COMMENT: These were the fights he had to have. Ozil. Guendouzi. Aubameyang. These were the showdowns Mikel Arteta needed to confront to get this Arsenal squad to where he wants to take it...
There's a momentum about Arsenal. Sure, the results can be inconsistent. The performances more so. But you can see what management are trying to do. The progress being made and the target of where they want to take this team is clearly evident - which is something you can't say for other clubs in the Premier League.
Pierre-Emerick Aubameyang's departure has upset many, not least Arsenal's exes. For them, Arteta is the culprit in all this. Martin Keown. Paul Merson. Both league winners with Arsenal. And both essentially branding Aubameyang's release to Barcelona as a failure of Arteta's man-management.

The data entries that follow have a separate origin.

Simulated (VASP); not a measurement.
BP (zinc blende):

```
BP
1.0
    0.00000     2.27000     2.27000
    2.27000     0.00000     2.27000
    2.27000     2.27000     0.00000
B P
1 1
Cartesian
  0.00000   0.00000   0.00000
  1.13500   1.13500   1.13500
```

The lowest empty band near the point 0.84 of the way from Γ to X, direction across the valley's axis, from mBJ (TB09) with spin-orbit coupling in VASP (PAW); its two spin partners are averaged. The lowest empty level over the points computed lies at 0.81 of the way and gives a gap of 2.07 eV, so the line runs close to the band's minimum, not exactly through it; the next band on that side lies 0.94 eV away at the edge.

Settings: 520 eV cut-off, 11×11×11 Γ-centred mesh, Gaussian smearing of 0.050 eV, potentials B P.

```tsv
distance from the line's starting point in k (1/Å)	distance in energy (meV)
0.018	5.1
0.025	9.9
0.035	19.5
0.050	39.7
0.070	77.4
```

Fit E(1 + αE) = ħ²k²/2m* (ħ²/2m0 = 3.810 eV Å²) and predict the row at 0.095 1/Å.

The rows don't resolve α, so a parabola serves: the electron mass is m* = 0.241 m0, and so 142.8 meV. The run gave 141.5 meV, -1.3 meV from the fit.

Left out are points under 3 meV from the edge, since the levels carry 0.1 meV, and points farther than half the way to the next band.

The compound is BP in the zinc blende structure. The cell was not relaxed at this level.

But for this column, it was a fight Arteta was always going to have to endure. The manager has a plan for this team. He also has a model in mind for the type of player he wants in this team. And Aubameyang just didn't fit.
But the former Gunners captain wasn't alone. Mesut Ozil has gone. As has Matteo Guendouzi, Shkodran Mustafi and even Hector Bellerin. Guendouzi apart, all inherited from Arsene Wenger. But these weren't the personalities, the professionals, for Arteta. And in a tetchy, pressurised media conference on Wednesday morning, the manager didn't mince his words when it came to questions about squad planning.
Ahead of Thursday night's trip to Wolves, Arteta was bombarded with questions about Aubameyang. From the decision to cut him loose. To the lack of a replacement being signed. To the striker's comments about him being the only problem he had at the club. Arteta took it all on and gave us a clear explanation of why things have been so combustible during recent transfer windows.
"We did what we believed was the right thing to do, first of all with the players that had to leave," said Arteta. "The squad composition and the contract situations were catching up in many of those situations and we had to make decisions and be fair as well with players who have not had a lot of minutes this season.
"That is what we did and then we had a very clear plan of what we could do and then it has to be doable."
Aubameyang and family at his Nou Camp signing presentation
Then came the kicker, as Arteta used a question about the failure to add to the squad in January to send an unmistakable message to those who have been shipped out these past 18 months.
He continued: "Edu and his team did a fantastic job and they continue to do that, but we are very clear: we only want the best people and the best players at this club and when we are in a rush or different pressures, and the reasons are not the right ones to get a player on board, we decided not to do it."
Pressed further about Aubameyang (the entire presser would always return to questions about the Gabonese), Arteta again didn't play coy. The explanation for his departure was simple: this isn't the Arsenal he first joined. The culture and the leeway Wenger gave his players no longer exists. It just doesn't serve what is needed inside the club today.
"I think it ended up in the best possible way for everybody," insisted Arteta. "I think when things change and the context changes, this is part of football. What we did yesterday or a month ago is not relevant.
"It's what we're doing today and what we're going to be able to do in the future and you have to make the decisions and we all made the decision that the best thing to do was to move on and now he plays for Barcelona."
Reputations don't count. History doesn't count. It's about what you can offer to Arsenal in the here and now - and into the future. Arteta articulating the work we've seen this Gunners squad undergo ever since his arrival from Manchester City.
And that was epitomised by Aubameyang. Who, as an Arsenal player, has been on a steady decline for the past 18 months. What he could offer Arsenal and Arteta today was nothing like what he was producing in that FA Cup winning run of 2020. And no amount of handing wringing from his fans in the media could paper over these ever widening cracks.
Indeed, the Aubameyang of May 2020 perhaps would still be an Arsenal player today - poor timekeeping n' all. But without the numbers and form to fall back on, the antics and behaviour simply became a liability.
Arteta again, "We did what we believed was the right thing to do... with the players that hadto leave."
Big contracts. Big reputations. Of course it was going to get messy. But like with Ozil. Arteta chose to fight. And it was a fight he had to have.
Not everyone is happy about it. But for where Arteta wants to take this Arsenal team, cutting loose Aubameyang was the only decision he could make.